His journey to relief pitching for the Diamondbacks.
Jose Ruiz was born in Guacara Venezuela. In 2011, the Padres signed him as an international free agent for $1.1 Million.
Daulton Varsho wasn’t the first catcher to change positions. Jose Ruiz was a catcher until 2016 when the Padres converted him into a relief pitcher. They were impressed by his throws to second base more than his other skills. The next season, in July of 2017, he made his first appearance in the Majors – one inning pitched with no hits, one strikeout, and one walk.
In December of 2017, the White Sox selected him off waivers. He stayed a White Sox relief pitcher for 5+ seasons. Five seasons is more than the average Major league player, so from that perspective, his move from catching to pitching led to his great success.
He pitched for Venzuela in the World Baseball Classic. One highlight was he did not allow an inherited runner to score for team USA. Another highlight to tell his grandkids was that he struck out future Hall-of-Fame player Mike Trout. Mike Trout swung and missed at strike three.
In April, because injuries depleted their bullpen (Corbin Martin, Cole Sulser, and Mark Melancon), the Diamondbacks acquired him for cash considerations.

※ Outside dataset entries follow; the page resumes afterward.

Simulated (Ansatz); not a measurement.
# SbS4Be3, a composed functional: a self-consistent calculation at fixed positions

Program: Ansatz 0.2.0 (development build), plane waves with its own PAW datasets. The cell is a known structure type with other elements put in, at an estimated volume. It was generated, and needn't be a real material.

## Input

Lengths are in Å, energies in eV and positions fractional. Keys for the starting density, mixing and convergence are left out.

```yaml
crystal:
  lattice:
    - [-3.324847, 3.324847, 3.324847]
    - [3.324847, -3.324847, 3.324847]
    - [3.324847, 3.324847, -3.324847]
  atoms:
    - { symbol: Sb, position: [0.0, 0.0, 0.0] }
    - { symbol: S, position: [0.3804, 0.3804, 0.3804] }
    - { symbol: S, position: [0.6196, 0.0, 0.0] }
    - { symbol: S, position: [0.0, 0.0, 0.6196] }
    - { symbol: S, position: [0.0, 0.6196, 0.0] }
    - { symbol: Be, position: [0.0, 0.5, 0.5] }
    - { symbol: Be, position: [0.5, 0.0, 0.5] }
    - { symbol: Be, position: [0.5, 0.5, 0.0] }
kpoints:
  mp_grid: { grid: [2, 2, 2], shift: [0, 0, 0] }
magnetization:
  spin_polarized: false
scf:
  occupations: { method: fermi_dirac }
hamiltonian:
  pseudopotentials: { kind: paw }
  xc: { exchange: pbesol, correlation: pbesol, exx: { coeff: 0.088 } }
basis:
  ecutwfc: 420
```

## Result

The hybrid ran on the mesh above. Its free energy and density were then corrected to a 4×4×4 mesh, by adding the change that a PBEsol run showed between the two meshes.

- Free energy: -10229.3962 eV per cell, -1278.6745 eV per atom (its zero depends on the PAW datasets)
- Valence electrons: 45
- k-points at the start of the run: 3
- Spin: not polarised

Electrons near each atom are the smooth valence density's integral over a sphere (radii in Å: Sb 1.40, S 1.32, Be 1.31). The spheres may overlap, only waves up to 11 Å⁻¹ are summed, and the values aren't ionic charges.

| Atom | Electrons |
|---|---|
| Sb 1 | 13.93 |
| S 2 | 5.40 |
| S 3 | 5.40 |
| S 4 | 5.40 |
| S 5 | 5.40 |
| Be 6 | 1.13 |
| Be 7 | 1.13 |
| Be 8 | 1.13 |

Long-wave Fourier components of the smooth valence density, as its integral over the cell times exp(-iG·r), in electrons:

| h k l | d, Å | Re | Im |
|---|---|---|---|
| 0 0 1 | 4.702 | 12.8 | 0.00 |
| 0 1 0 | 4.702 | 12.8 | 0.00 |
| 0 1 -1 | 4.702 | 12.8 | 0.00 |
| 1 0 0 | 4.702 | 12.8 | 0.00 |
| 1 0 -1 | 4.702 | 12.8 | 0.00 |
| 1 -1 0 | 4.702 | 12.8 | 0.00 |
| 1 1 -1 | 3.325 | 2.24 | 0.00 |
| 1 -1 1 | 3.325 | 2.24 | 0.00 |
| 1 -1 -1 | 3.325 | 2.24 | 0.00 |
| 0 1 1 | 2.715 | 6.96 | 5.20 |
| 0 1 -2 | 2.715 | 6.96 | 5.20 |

He pitched well until this season.
His best seasons were 2020, 2021, and 2022. With the caveat that Baseball Reference shows that he pitched much better in low leverage situations than high leverage situations, let’s look at his overall statistics.
The following table shows he pitched well enough to be a regular player in the bullpen in 2020, 2021, and 2022. His fastball averaged more than 95 MPH (this season at the 83rd percentile in the Majors), and his curve ball got a lot of whiffs (much more than other pitchers’ curve balls per Brooks Baseball).
Then 2023 happened. His ERA and FIP changed from good to bad. Let’s look at possible reasons.
The following table shows that his curveball gets an awesome amount of whiffs. Although in 2022 and 2023, curveballs were 29% of his pitches, in his first game with the Diamondbacks curveballs were 43.5% of his pitches. His first four pitches as a Diamondback were curveballs! Perhaps more frequent curveballs is one factor that will contribute to Ruiz’s results bouncing back.
The following table shows that this season his whiffs per pitch remained high, while his strikeouts per batter fell dramatically. Perhaps more frequent curveballs will cause more frequent strikeouts.
The following table shows that too many of his pitches were down broadway (center of the plate). Although his rate of homers on those pitches was better than Scott McGough and Carlos Vargas, there were too many down broadway and batters took advantage of them.
He fits in the Diamondbacks bullpen.
In the off-season, the Diamondbacks rebuilt their bullpen, with great results so far. Jose Ruiz shares characteristics that most of the rebuilt bullpen seems to share (high velocity fastball, high strikeouts per batter faced, high whiffs per pitch, and low ball-in-play per strike.
At 28.5 years old, Jose Ruiz fits well with the young Diamondbacks’ bullpen, with three pitchers older and four pitchers younger.
Perhaps something as simple as throwing less pitches down broadway could result in Jose Ruiz returning to his results of 2021 and 2022 (even if at the cost of a few more walked batters).
Because he has zero options, instead of making his improvements in the minors, he will make them in the Majors. Improving in the Majors is consistent with the Diamondbacks’ philosophy that improvement continues at all levels, including the Majors.